Mr. Lamin Bangura told us, "Those of us living here hustle under the hot burning sun and need water constantly to rehydrate... so if we do not replace this with enough clean water, our days will be numbered. We could die at any moment through minor sicknesses."
One of the great things about this urban environment is how each household has its own pit latrine. They seem to be well kept, too. We're still seeing the fruits of our first training with people living here; the pits are covered when not in use and some even have hand-washing stations right outside (over 60%).
Even the water containers are clean, and drinking water is kept up off the ground.
100% of households have clotheslines, all but one or two have bathing shelters, and most people have garbage pits. However, dish racks still need to be adopted here.
Here is what we plan to do about it:
There will be hygiene and sanitation training sessions offered for three days in a row.
After our visit, the hygiene and sanitation trainer decided it would be best to teach community members how to build a tippy tap (a hand-washing station built with a jerrycan, string, and sticks). They will use these tippy taps for hand-washing demonstrations, and will also teach about other tools like dish racks and the importance of properly penning in animals.
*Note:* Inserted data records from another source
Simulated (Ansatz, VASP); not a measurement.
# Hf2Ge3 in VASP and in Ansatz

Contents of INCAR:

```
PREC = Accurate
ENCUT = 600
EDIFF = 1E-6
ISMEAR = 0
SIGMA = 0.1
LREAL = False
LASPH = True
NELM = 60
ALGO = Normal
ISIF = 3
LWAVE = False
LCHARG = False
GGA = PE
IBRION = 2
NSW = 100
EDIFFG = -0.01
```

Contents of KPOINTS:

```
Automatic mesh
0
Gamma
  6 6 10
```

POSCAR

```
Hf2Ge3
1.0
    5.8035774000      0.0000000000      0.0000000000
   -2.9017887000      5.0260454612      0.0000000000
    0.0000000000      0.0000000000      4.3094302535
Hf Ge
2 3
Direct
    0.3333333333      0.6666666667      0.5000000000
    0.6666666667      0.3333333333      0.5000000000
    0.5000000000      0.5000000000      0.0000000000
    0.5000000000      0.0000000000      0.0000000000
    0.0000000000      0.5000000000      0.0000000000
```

We've developed an innovative method to convert hand-dug wells into boreholes. We are hoping we can drill down an additional 30 or more feet to make this a water source that lasts through all seasons.
The pump will be removed, and we either drill from the top or a man will be lowered inside with a hand auger. This hand auger will allow the team to drill several meters deeper to hit a sufficient water column that will ensure the well supplies water throughout the drier seasons. As the team drills, casing will be installed, transforming this hand-dug well into a pseudo-borehole. PVC piping will connect this lower system directly to the pump, a construction that we know will also improve the quality of water.
Once this plan is implemented, everyone within the community will have access to safe drinking water in both quality and quantity, even through the dry months.
This project is a part of our shared program with Mariatu’s Hope. Our team is pleased to provide the reports for this project (edited for readability) thanks to the hard work of our friends in Sierra Leone.